It's at once noticeable that of the 32 stories listed only 6 have been published since 1970, and none since 1983. This in part reflects my own lack of reading within SF in the last ten years; from regularly buying and reading ANALOG, AMAZING, FANTASTIC, FANTASY & SCIENCE FICTION and other lesser magazines, as well as the original anthologies like NEW WRITINGS, ORBIT, NOVA, I have declined to listlessly leafing through Catherine's lifetime subscription copies of INTERZONE, a magazine I doubt either of us would actively seek out otherwise. I even, to my great surprise, allowed acquisition of F&SF to slip after Kristine Kathryn Rusch took hold and reduced it even more towards the writers-school common denominator that had been its gradual slippery slope of fate in the years of ELF's declining interest. (Oh for the days of Boucher/McComas, Mills, Avram Davidson every issue a fresh joy, an explosion of wonder - I have a complete set to 1994, and re-read them often with real pleasure and discover wonders still). Perhaps people in thirty years time will consider INTERZONE thus?  That's  a definite maybe. Equally unlikely is that INTERZONE could assemble an annual BEST OF  ...  equivalent to the extraordinary BEST OF F&SF 9, in which no less than four of the stories above were reprinted, and from which contains several other equally good propositions for this list. And the 1964 Panther edition had a  great  cover too!

(A word from July 2003 - almost ten years after writing that I still rate many of those stories highly. There are some I might delete, some I definitely would delete, and quite a few others more recently read - but not necessarily recently published! - that I'd insert.
I feel too that I may have been too hard on INTERZONE, which deserves to be remembered with respect for its encouragement of the wonderful STEPHEN BAXTER if nothing else.
Maybe I should do a new list.)

from RASTUS JOHNSON'S CAKEWALK 4 - February 1994

BOODLE-IT WIGGINS' DREAM 

NO TIME
Early evening, and the sun is going down. At Pembrokeshire Fandom
Headquarters Burrow Catherine is snorting with glee over some obscure
Thirties detective story and I'm rooting through The Penguin Guide
to Jazz. How could I possibly have got to the age of forty-two without
hearing HANK MOBLEY's `Soul Station'? Or anything by ANTHONY
BRAXTON, or DEREK BAILEY? Why haven't I got a copy of PETER
BROTZMANN's `Machine Gun'? Or MULLIGAN's `Age of Steam'.
And who the hell are most of these people anyway - BOB MOVER,
NIELS RYDE, the PAT BROTHERS, GEORGE `KID SHEIK'
COLAR? Good grief. I set aside the mighty tome and stare with renewed
wonderment at the ceiling; those are just the tip of the iceberg too.
There's all the other stuff I want to hear; Tuvan throat singing,
for example. The two BACK DOOR albums I've never even seen,
the CAROL GRIMES AND DELIVERY lp from about 1970 that still
hasn't been reissued (though it's probably best heard through the
golden mists of faulty recollection really), a decent LES PAUL
AND MARY FORD compilation that doesn't cost over 100, more
Moroccan music, PRINCE BUSTER's single `Johnny Cool'. The complete
BLIND WILLIE MCTELL on Document, only 50 the set. The list goes ever on.

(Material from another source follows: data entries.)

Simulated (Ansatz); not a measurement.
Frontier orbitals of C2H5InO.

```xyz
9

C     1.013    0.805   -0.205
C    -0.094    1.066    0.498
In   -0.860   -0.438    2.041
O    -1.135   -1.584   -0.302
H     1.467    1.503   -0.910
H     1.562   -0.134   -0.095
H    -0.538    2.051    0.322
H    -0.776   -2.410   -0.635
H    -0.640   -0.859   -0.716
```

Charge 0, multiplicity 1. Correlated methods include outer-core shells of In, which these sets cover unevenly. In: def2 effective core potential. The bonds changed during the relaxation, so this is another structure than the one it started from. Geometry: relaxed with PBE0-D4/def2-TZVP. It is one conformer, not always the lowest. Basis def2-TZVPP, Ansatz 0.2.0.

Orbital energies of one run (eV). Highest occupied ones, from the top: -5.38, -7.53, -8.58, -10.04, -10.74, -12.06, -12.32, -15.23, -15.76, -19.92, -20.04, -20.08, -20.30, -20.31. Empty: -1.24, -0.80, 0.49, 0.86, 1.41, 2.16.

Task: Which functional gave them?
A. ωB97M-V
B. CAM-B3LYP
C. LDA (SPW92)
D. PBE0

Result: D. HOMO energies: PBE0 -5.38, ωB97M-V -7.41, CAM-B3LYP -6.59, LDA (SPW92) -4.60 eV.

But it's not just money that's short. Let's see, there's 1194 pages
of commentary in this Jazz CD Guide, average 10 records per page,
that's 11,940 right there and that's only what was in print at the
time of writing. And only Jazz too. Crikey, even if you just stuck
to that and average say 5 hours to get to some decent understanding
of each record (some could be dispensed with in seconds JIMMY
GIUFFRE's `Quasar', for example, uncharacteristic utter crap whereas
others might take weeks spread over years like ERIC DOLPHY's
`Out to Lunch') you're looking at about sixty thousand hours for
gods sake. Even if you had the ability to keep this up ten hours a
day five days a week it would take twenty three years bloody hell!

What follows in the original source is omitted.